Toyota Group (TM.US) has announced an extension to the acceptance period for its tender offer to take a key subsidiary private. This move indicates the Japanese industrial giant requires more time to secure shareholder support amid strong resistance from activist investment firm Elliott Investment Management. According to the announcement, the new deadline has been set for March 2, while the offer price remains unchanged from the initial expiration date this past Thursday. This extension marks a further escalation in the high-stakes standoff between Toyota and Elliott, simultaneously providing the activist fund with continued opportunity to block a deal it views as significantly undervaluing the subsidiary.
While the extension offers Toyota a window to lobby more investors, it also leaves room for the share price to rise further above the tender offer price. This dynamic could pressure Toyota to increase its premium to get the deal approved. The privatization plan has been contentious from the outset. Toyota's initial offer of 16,300 yen per share last June drew immediate criticism from investors and analysts, who accused the company of attempting a "low-ball" bid to squeeze out shareholders. Under ongoing pressure from Elliott, Toyota raised its offer to 18,800 yen per share, valuing the subsidiary at 6.1 trillion yen overall, yet this revised price still sits below the current market capitalization, offering little reassurance.
The subsidiary's share price reversed earlier losses, climbing as much as 1.7% intraday to 20,000 yen. Under the proposed terms, the total cost for Toyota Group's privatization efforts would reach 5.4 trillion yen, with the acquisition of this specific subsidiary alone requiring 4.3 trillion yen. As the most vocal opponent of the deal, Elliott has presented an alternative independent proposal. It argues that the subsidiary could achieve a valuation exceeding 40,000 yen per share by 2028 through measures such as unwinding cross-shareholdings, integrating operations, optimizing capital allocation, and advancing governance reforms.
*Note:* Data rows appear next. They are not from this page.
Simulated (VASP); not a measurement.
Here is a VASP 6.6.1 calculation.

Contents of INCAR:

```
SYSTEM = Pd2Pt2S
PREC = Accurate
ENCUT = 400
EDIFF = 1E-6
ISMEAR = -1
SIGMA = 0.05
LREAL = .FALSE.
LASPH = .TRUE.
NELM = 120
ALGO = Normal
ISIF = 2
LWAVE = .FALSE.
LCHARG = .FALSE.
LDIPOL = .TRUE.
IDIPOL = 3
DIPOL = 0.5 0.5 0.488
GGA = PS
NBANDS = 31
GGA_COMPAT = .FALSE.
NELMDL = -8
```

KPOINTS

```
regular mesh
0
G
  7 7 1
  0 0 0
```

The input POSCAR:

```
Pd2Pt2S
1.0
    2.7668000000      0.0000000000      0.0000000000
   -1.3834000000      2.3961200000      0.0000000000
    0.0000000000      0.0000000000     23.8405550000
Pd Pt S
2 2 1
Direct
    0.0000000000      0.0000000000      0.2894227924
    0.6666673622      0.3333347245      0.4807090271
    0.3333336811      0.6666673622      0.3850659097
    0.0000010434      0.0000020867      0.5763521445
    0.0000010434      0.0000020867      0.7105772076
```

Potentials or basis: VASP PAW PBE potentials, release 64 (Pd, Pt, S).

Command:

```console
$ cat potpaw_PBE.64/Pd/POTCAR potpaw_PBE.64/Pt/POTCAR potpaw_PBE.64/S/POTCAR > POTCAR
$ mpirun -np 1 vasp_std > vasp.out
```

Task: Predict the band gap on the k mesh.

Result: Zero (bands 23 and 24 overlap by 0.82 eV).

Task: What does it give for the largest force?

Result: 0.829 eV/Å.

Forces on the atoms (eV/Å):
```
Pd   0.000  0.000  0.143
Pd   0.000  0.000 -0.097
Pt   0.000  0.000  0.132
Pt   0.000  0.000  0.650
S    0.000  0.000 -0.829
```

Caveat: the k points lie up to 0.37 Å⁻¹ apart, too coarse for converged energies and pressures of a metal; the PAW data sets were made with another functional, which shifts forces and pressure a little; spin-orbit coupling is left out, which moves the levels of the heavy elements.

The subsidiary is one of the world's largest manufacturers of forklift trucks. It originated from a company founded by Toyota Group's founder, Sakichi Toyoda, to commercialize his invention of an automatic loom. His son, Kiichiro Toyoda, later established Toyota Motor, which is now the world's largest automaker. Akio Toyoda, Kiichiro's grandson, led Toyota Motor as CEO for 14 years before stepping down from that role in 2023 and becoming Chairman. As the Toyota empire has expanded, the network of cross-shareholdings within the group has grown increasingly complex. The Japanese government has recently intensified its calls for companies to unwind such arrangements, aiming to improve corporate governance, enhance transparency, and boost shareholder returns.